Friday, February 27, 2009

Bake Trish's Favorite Dish

On Wednesday there was a baking competition, a mix between iron chef and top chef.  The objective was to use the secret ingredient, white chocolate, in a dessert dish.  The winning dish would be featured in Cafe Ventanas and would be judged based on Taste, Presentation, and Most Original recipe.  I entered two, but only my white chocolate-coconut cookies won second in the best taste category.  I thought the cookie torte tasted good, but the judges took only a little slice from the edge which was a little harder than the center, and probably didn't have as many kit-kats.  This one was a little more difficult since I didn't have sticks of butter, but rather little individually wrapped slices that I had to measure together to make 3/4 cup.  I've made both of these recipes before and they probably have turned out better at home because at least there I have a reliable oven!

White Chocolate-Coconut Cookies

by Paula Deen, Food Network


1 teaspoon baking powder

1 teaspoon baking soda

2 1/4 cups all-purpose flour

1/2 teaspoon salt

2 sticks butter, softened

1/2 cup packed light brown sugar

1 egg

1 teaspoon vanilla extract

1 cup quick cooking oats

3/4 cup shredded coconut flakes


For garnish:

8 ounces white chocolate, melted

3/4 cup toasted, shredded coconut flakes



Preheat oven to 350 degrees F.

In a small mixing bowl, whisk together the baking powder, baking soda, flour and salt. In a large mixing bowl, cream the butter and brown sugar together until light and fluffy with a hand held electric mixer. Beat in the egg. Add the dry ingredients and beat until just combined. Fold in the oats, vanilla extract and shredded coconut flakes.

Form walnut-sized balls of the mixture and drop 2 inches apart onto parchment paper-lined sheet pans. Bake in a preheated oven for about 10 minutes until the bottoms of the cookies are golden brown. Remove from oven and cool completely.

When the cookies are cool, dip them halfway into the melted white chocolate and then into the toasted shredded coconut flakes. Set them down onto parchment paper-lined sheet pans to dry completely.

White Chocolate Kit-Kat Cookie Torte

adopted from Kraft Foods


2 cups flour
1 tsp.  baking soda
1/4 tsp. salt
3/4 cup  (1-1/2 sticks) butter or margarine, softened
1/2 cup granulated sugar
1/2 cup  firmly packed brown sugar
1 egg
1 tsp.  vanilla
5 packages of White Chocolate Kit-Kat Bars (chopped)

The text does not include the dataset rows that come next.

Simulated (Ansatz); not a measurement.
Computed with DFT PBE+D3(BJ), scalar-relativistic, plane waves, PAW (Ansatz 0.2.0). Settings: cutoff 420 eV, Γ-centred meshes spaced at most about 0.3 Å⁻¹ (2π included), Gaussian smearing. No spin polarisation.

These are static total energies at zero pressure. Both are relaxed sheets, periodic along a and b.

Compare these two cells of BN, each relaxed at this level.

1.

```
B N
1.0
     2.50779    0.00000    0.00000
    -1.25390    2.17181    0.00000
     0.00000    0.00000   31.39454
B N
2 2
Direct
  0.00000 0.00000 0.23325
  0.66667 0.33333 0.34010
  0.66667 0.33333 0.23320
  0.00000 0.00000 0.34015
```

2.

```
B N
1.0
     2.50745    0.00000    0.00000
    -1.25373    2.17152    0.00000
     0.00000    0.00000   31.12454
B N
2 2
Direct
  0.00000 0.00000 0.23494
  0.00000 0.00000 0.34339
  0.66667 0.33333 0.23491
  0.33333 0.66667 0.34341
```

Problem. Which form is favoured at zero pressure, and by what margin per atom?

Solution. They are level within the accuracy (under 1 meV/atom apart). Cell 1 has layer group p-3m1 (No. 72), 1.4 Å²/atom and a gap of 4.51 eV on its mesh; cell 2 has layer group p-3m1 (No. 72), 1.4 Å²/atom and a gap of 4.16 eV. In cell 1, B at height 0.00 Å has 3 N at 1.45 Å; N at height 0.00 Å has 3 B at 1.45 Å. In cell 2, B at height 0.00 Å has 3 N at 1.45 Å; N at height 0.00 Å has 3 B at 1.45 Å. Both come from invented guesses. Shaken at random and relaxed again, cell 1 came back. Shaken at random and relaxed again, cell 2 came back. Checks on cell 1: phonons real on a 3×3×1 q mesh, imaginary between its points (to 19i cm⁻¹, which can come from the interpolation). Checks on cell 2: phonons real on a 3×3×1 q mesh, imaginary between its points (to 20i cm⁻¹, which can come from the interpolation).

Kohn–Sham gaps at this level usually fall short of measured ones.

Preheat oven to 350°F. Mix flour, baking soda and salt; set aside.
Beat butter and sugars in large bowl with electric mixer on medium speed until light and fluffy. Add egg and vanilla; beat well. Add flour mixture; beat on low speed until well blended. Stir in kit-kats. Spread into 9-inch springform pan.
Bake 45 to 50 minutes or until toothpick inserted in center comes out clean. Cool completely on wire rack.